UNITED STATES DISTRICT COURT FOR THE DISTRICT OF COLUMBIA
June 24, 2008
VANESSA A. MCFADDEN, PLAINTIFF,
BALLARD, SPAHR, ANDREWS, & INGERSOLL, LLP, ET AL., DEFENDANTS.
The opinion of the court was delivered by: John M. Facciola United States Magistrate Judge
This case has been referred to me for resolution of all non-dispositive motions. Currently before me is Plaintiff's Motion to Strike Defendant's Reply to Plaintiff's Response to Statement of Undisputed Facts ("Motion to Strike") [#56].
Plaintiff moves this Court to strike Defendants' Reply to Plaintiff's Response to Statement of Undisputed Facts and Response to Statement of Genuine Issues of Material Fact ("Reply Statement") [#54]*fn1 , which she argues is "redundant [and was filed] without authority or leave of court, and has placed unfair influence on this Court." Motion to Strike at 1.

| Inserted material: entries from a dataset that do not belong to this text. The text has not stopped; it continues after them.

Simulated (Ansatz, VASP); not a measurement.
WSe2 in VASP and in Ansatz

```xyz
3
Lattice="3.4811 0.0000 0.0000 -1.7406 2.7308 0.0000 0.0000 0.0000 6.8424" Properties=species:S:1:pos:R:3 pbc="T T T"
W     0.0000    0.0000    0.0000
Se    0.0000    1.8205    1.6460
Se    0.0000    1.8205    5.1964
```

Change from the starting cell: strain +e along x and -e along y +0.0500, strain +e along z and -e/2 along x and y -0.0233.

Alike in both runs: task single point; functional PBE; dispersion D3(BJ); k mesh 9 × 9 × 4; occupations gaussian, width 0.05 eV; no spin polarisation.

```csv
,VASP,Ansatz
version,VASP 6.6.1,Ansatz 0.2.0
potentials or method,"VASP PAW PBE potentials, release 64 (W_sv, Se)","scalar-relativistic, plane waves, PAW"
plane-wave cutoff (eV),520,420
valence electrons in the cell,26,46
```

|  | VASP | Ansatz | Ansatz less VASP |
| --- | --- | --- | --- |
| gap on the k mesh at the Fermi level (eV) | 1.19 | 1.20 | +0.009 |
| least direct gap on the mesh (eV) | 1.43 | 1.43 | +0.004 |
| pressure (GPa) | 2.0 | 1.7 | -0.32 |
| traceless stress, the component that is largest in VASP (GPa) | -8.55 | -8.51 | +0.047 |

Rule 12(f) of the Federal Rules of Civil Procedure permits the court to strike "from a pleading an insufficient defense or any redundant, immaterial, impertinent or scandalous mater." Fed. R. Civ. P. 12(f). A pleading is a document in which a party "sets forth or responds to allegations, claims, denials or defenses." Black's Law Dictionary at 1191 (8th ed. 2004). Under Rule 7 of the Federal Rules of Civil Procedure, the only pleadings that are permitted are a complaint, an answer to a complaint, an answer to a counterclaim or a crossclaim, a third-party complaint, an answer to a third-party complaint and, if ordered, a reply to an answer. Fed. R. Civ. P. 7(a). The document that plaintiff seeks to strike is not a pleading and is therefore not subject to being stricken upon the application of a party. Kopff v. Battaglia, 425 F. Supp. 2d 76, 86 n.13 (D.D.C. 2006); Sum of $66, 839.59 Filed in Registry of Court v. IRS, 119 F. Supp.2d 1358, 1359 n.1 (N.D. Ga. 2000); 2 J. Moore, et al., MOORE'S FEDERAL PRACTICE § 12.37 (3d ed. 2008) ("Motions, briefs or memoranda, objections, or affidavits may not be attacked by the motion to strike").*fn2
A court has "liberal discretion" to strike document on its own initiative, Pigford v. Veneman, 215 F.R.D. 2, 4 (D.D.C. 2003), and often does so in order to enforce local rules. See, e.g., Superior Production Partnership v. Gordon Auto Body Parts Co., Ltd., No. 06-cv-916, 2008 WL 2230774, at *1 (S.D. Ohio May 28, 2008) ("[T]he Court may choose to strike a filing that is not allowed by local rule, such as a surreply filed without leave of court."). Indeed, this Court exercised that discretion in this very case by striking plaintiff's initial Motion to Strike for failure to comply with Local Rule 7(m). See Minute Order (1/29/08). As to the Reply Statement, however, the Court does not find any violation of the Local Rules that would justify its striking. Plaintiff argues that Local Rule 7(h) sets forth the briefing rules for motions for summary judgment and does not authorize the Reply Statement, which she characterizes as a second statement of undisputed facts. Motion to Strike at 2. Plaintiff is correct that this rule does not affirmatively grant a party the right to file a second statement of undisputed facts; at the same time, however, it contains no prohibition against such a filing -- in fact, it makes no reference at all to what is or is not permitted to be filed as part of a reply in support of a motion for summary judgment.*fn3 LCvR 7(h). The motion will therefore be denied.